I organized the gateware build rules as follows:

  • make <project>_synth: Synthesize the given gateware project. The output of synthesis is a .dcp checkpoint file.
  • make <project>_bit: Implement the given gateware project and generate its bitstream. This is a file with extension .bit. Note that only the gateware is built, not the SW project running on top of this gateware. The internal memory reserved for the software program will be left empty. This target depends on the <project>_synth target.
  • make <project>_bit_sw: The project software image is merged into the FPGA bitstream file. The result is a file with extension .sw.bit. The <project>_bit_sw target depends on the <project>_bit target above and on the software target associated with the gateware project.

Gateware Build Targets.

Gateware Build Targets.

For a full description of BoxLambda’s build system, see https://boxlambda.readthedocs.io/en/latest/build-system/.

Other BoxLambda Changes

  • I added limited C++ support to the build system. This boiled down to two things:
    • Adding a CXX compiler and flags in the toolchain.cmake file. The CXX flags reduce the C++ environment such that there’s no C++ run-time environment required, at the expense of thread-safe statics and exception handling:

        set(CMAKE_CXX_COMPILER riscv32-unknown-elf-gcc)
        set(CMAKE_CXX_FLAGS_INIT "-msave-restore -fshort-enums 
        -march=rv32imc -mabi=ilp32 -fno-threadsafe-statics -fno-exceptions")
      
    • Surrounding C-based APIs (I have a mixed bag of C and C++ code) with extern “C” {} brackets for compatibility with C++ code.

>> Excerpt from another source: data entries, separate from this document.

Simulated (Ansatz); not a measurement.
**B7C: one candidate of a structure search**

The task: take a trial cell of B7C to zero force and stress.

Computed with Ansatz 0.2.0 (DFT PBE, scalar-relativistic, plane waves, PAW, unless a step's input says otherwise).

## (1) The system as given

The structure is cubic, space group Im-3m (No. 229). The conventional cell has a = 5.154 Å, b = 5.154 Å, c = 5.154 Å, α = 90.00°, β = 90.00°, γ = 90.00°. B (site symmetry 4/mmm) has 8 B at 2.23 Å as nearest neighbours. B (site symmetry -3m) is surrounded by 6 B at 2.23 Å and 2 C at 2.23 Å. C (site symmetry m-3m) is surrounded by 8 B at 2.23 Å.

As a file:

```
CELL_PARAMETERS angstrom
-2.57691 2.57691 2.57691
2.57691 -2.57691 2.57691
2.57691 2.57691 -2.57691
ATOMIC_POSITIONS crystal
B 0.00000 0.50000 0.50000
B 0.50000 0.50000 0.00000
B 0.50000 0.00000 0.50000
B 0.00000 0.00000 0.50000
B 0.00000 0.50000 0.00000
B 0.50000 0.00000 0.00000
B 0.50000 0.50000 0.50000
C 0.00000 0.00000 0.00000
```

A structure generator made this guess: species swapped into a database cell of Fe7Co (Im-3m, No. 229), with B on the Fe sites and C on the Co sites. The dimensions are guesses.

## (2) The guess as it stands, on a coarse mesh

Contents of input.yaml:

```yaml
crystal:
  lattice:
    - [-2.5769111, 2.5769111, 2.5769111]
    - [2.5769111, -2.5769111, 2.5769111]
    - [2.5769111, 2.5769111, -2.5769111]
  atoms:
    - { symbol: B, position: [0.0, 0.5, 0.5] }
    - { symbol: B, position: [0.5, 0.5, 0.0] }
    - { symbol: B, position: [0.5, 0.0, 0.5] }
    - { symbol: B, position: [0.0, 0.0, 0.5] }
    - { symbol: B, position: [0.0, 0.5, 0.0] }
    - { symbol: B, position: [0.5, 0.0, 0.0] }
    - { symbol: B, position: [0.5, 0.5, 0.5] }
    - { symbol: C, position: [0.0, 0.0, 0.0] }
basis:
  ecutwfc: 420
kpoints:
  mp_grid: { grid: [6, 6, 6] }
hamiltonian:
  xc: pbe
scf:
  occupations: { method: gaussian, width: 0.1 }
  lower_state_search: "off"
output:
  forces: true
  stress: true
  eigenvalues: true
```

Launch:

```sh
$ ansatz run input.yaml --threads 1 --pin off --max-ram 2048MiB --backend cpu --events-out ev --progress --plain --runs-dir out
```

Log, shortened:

        #ifdef __cplusplus
        extern "C" {
        #endif
        ...
        #ifdef __cplusplus
        }
        #endif
      
  • I created two linker script variants:
    • boxlambda/sw/components/bootstrap/link_internal_mem_64K.ld: This is the linker script for an internal memory size of 64KB. This script results in a software image that can run both on the Arty-A7-35T and the Arty-A7-100T (FPGA and simulation).
    • boxlambda/sw/components/bootstrap/link_internal_mem_256K.ld: This is the linker script for an internal memory size of 256KB. This script results in a software image that only runs on the Arty-A7-100T (FPGA and simulation).
  • I created two simulation build tree variants:
    • sim-a7-35 for Verilator simulation of Arty-A7-35T builds
    • sim-a7-100 for Verilator simulation of Arty-A7-100T builds.

Try It Out

Setup

  1. Install the Prerequisites.
  2. Get the BoxLambda repository:
     git clone https://github.com/epsilon537/boxlambda/
     cd boxlambda
    
  3. Switch to the updatemem tag:
     git checkout updatemem
    
  4. Set up the repository. This initializes the git submodules used and creates the default build trees:
     ./boxlambda_setup.sh
    

Hello World on Arty A7

  1. If you’re running on WSL, check BoxLambda’s documentation On WSL section.

  2. Build and time the hello_world project in an Arty A7 build tree (arty-a7-35 or arty-a7-100):
     cd build/arty-a7-35/gw/projects/hello_world
     time make hello_world_bit_sw
    
  3. Connect a terminal program such as Putty or Teraterm to Arty’s USB serial port. Settings: 115200 8N1.
  4. Download the generated bitstream file to the Arty A7:
     make hello_world_load
    
  5. Verify the test program’s output in the terminal. You should see something like this:

     Hello, World!
     This is not a simulation.
    
  6. Modify the hello world source code: boxlambda/sub/ibex_wb/soc/fpga/arty-a7/sw/examples/hello/hello.c. E.g. change the string "Hello, World!\n" to "Hola, Mundo!\n".
  7. Rebuild and time the hello_world project:
     time make hello_world_bit_sw
    
  8. Note that the build time is just a few seconds now, whereas it was a few minutes the first time around.
  9. Download the generated bitstream file to the Arty A7 to make sure that the bitstream includes the modified hello message:
     make hello_world_load
    

Conclusion

With the UpdateMEM-based build flow, software changes are picked up and merged into the FPGA bitsteam file in a matter of seconds. This makes the lather-rinse-repeat loop of testing software on FPGA significantly shorter. This approach only works for small programs that fit in internal memory, however. At some point, I will have to load larger software programs into DDR memory. In such a scenario, I will have to resort to a JTAG and/or BIOS-based boot sequence.